In this May 9, 2016, photo,Thailand's Crown Prince Vajiralongkorn is seated at the royal plowing ceremony in Bangkok. Thailand's Royal Palace said on Thursday, Oct. 13, 2016, that Thailand's King Bhumibol Adulyadej, the world's longest reigning monarch, has died at age 88. (AP Photo/Sakchai Lalit)
Original Publication Date October 13, 2016 - 6:50 AM

Thailand's next king, Crown Prince Maha Vajiralongkorn, carries a son's burden of living up to a great father.

King Bhumibol Adulyadej, who died Thursday at the age of 88, reigned for 70 years with almost legendary rectitude and devotion to his country's development.

The 64-year-old Vajiralongkorn, the second child and only son of Bhumibol and Queen Sirikit, however, is dogged by a reputation that some fear could weaken respect for the monarchy.

Bhumibol designated Vajiralongkorn to be his successor more than 40 years ago. There were other possible candidates for succession — including a younger sister — and there had been speculation one might be chosen. Thai Prime Minister Prayuth Chan-ocha put such talk to rest Thursday when he said the prince should ascend to the throne according to the constitution.

Prayuth said he had an audience with the prince, and that he has asked for more time to mourn the loss of his father along with the rest of the country before he becomes king.

"Once the crown prince has expressed his sadness and bereavement over his father, and once the time is appropriate, he affirms that he realizes the duties of the heir of the throne," Prayuth said. "In regards to royal duties, he will continue to do them as the crown prince. He wishes everyone understands and does not make things chaotic."

The public at large has long traded rumours about Vajiralongkorn's finances, hot temper and other matters. Three stormy marriages are a matter of public record.

"When you are born into this position you have to accept it," he told the women's magazine Dichan in a rare interview in 1987. "Some people like me, some people don't like me. It's their right. ... Wherever you go there is gossip. If you are busy with gossip you don't have to work."

Although he attends the requisite royal ceremonies and in recent years filled in for his father for some ceremonial and diplomatic duties, the prince is generally a private figure, visibly ill at ease in most public settings. His three sisters and first wife often appear on the nightly television broadcasts of royal news, attending social functions and carrying out good works that burnish the monarchy's reputation.

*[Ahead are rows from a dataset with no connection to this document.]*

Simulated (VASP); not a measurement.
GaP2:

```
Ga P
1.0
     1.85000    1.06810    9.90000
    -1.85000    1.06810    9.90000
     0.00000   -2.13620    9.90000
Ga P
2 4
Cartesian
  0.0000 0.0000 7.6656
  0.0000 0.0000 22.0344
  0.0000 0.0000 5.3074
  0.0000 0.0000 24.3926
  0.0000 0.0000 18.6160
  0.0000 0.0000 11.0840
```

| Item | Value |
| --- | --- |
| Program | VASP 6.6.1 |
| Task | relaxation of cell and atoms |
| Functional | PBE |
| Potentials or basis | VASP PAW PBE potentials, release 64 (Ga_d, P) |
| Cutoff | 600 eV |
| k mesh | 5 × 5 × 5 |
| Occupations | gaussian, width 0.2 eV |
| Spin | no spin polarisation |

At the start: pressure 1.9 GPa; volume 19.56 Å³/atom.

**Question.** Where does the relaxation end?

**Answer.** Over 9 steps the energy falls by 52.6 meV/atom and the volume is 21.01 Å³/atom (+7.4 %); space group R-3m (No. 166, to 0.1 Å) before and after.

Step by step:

Vajiralongkorn's appearances are less frequent. While all the siblings travel abroad frequently, his sisters usually are promoting their homeland in one manner or another. The prince's activities are usually personal and unpublicized, outside of the occasional tabloid story in the country he is visiting.

But in 2015, he made two high-profile public appearances in Thailand, leading thousands of people in mass bicycling events to mark the birthdays of his mother and his father. Many saw the events as an attempt to raise his profile in preparation for his eventual installation as king.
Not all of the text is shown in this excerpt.